Tuesday, September 13, 2005

Christian husbands might not be violent brutes

Conversations :: View Forum - Religious Studies

I regret that I cannot supply a link to the article ("Religious Studies: From family to community, two professors research the role of faith.") from the October 2005 issue of Arts & Sciences, alumni magazine of UVa, but it is not on the web. The link is to a comment forum on the alumni website. The article discusses the separate work and books of two UVa profs.

First, we have the book "Soft Patriarchs, New Men: How Christianity Shapes Fathers and Husbands" by W. Bradford Wilcox, assistant professor of sociology. Prof. Wilcox studied three groups of husbands and fathers - evangelicals with traditional views on gender and family roles, mainline Protestants with more egalitarian views, and those with no religious affiliation - with respect to their relationships with their wives and children.

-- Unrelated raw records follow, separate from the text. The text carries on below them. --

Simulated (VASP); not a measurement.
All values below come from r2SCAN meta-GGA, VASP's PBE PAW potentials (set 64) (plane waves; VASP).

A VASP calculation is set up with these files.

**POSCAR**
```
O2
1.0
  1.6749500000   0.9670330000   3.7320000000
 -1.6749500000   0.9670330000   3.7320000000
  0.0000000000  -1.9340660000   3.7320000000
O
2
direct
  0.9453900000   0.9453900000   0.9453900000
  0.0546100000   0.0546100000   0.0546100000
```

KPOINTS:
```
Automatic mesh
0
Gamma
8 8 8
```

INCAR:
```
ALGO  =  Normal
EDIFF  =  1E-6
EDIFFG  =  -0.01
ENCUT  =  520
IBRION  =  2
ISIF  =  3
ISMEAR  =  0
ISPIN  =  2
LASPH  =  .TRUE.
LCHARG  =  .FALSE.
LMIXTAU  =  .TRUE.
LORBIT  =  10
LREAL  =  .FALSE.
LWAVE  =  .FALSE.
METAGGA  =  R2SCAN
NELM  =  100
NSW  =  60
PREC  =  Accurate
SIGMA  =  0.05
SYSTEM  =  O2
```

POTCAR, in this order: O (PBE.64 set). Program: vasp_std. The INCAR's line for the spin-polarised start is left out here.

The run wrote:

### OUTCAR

Among the findings that Wicox says have surprised his colleagues and journalists is "that churchgoing evangelical family men have the lowest rates of domestic violence of any major religious or secular group in the United States." This is so in spite of the fact that such men are stricter disciplinarians and do less housework than other husbands.

Wilcox finds that women evaluate the quality of their marriages less by perceived equality with their husbands or shared domestic chores and more by how much time their husbands spend meeting the emotional needs of the family. Churchgoing evangelical husbands do more of this "emotional work" which is one of the lesser appreciated results of the work of organizations like Promise Keepers and Focus on the Family.

As Wilcox puts it, in their pursuit of strong, traditional families - stable two-parent households, delaying sex until marriage, etc. - these men have resorted to "progressive strategies." Thus, the ideal of male servant-leadership produces husbands and fathers who are more inclined than their liberal or secular counterparts to do the hard and time-consuming work of actually tuning in to the emotional needs of their wives and children.

The second work examined in this article is "The Beloved Community" (the title is a quote from a 1956 speech by Rev. Martin Luther King, Jr.) by Charles Marsh, professor of religious studies. Marsh, a white man who grew up during the civil rights struggles as the son of a Baptist minister in Mississippi, describes his work as reclaiming the role of of faith in informing the struggle for social justice and the care of the poor and oppressed.